CAPE CANAVERAL, Fla. (Reuters) – Elon Musk’s SpaceX was due to launch 60 small satellites into low-Earth orbit on Wednesday, part of his rocket company’s plan to sell Internet service beamed from space to fund his grander interplanetary ambitions.
FILE PHOTO: A SpaceX Falcon 9 rocket (in center, in a horizontal position), is readied for launch on a supply mission to the International Space Station on historic launch pad 39A at the Kennedy Space Center in Cape Canaveral, Florida, U.S., February 17, 2017. REUTERS/Joe Skipper/File Photo
The billionaire entrepreneur and chief executive officer of Tesla Inc praised the mission and the design of the satellites on a call with reporters ahead of the launch but cautioned that success was far from guaranteed.
“It’s possible that some of these satellites may not work,” Musk said. “It’s a small possibility that all of the satellites will not work. We’ve done everything we can to maximize the probability of success.”
Musk said he expects launch services revenue to top out around $3 billion per year, making Starlink key to generating the cash that privately held SpaceX needs to fund Musk’s larger dream of developing a new Starship capable of flying paying customers to the moon and eventually trying to colonize Mars.
“We think this is a key stepping stone on the way toward establishing a self-sustaining city on Mars and a base on the moon,” Musk said.
The first 60 Starlink satellites, stacked together atop a SpaceX Falcon 9 rocket, were due to blast off from the Cape Canaveral Air Force Station in Florida at 10:30 p.m.

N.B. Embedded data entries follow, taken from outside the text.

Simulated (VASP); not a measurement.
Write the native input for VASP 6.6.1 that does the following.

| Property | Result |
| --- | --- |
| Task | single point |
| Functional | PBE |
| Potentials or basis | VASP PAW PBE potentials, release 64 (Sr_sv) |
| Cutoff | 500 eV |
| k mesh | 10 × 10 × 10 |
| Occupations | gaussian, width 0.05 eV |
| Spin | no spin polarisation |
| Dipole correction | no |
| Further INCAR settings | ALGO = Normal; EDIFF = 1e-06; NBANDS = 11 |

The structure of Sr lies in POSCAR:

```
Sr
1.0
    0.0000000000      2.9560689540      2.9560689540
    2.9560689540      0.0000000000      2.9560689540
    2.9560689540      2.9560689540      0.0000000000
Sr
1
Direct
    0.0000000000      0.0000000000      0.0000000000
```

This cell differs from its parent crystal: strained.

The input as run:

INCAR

Musk plans to send as many as 12,000 satellites into space as soon as 2024 to make high-speed internet available from space across the world.
But he faces stiff competition. In February, satellites built by Airbus SE and partner OneWeb blasted off from French Guiana, the first step in a similar plan to give millions of people in remote and rural areas high-speed internet from space.
Companies LeoSat Enterprises and Canada’s Telesat are also working to build data networks with hundreds or even thousands of tiny satellites that orbit closer to Earth than traditional communications satellites, a radical shift made possible by leaps in laser technology and computer chips.
Musk said SpaceX has “sufficient capital” to get Starlink to an operational level but would potentially need to raise money if things go wrong with the multibillion-dollar endeavor.
Musk has faced other challenges. In November the entrepreneur, frustrated with the pace at which Starlink satellites were being developed, fired at least seven people on the program’s senior management team at a campus in Redmond, Washington, outside of Seattle, Reuters reported.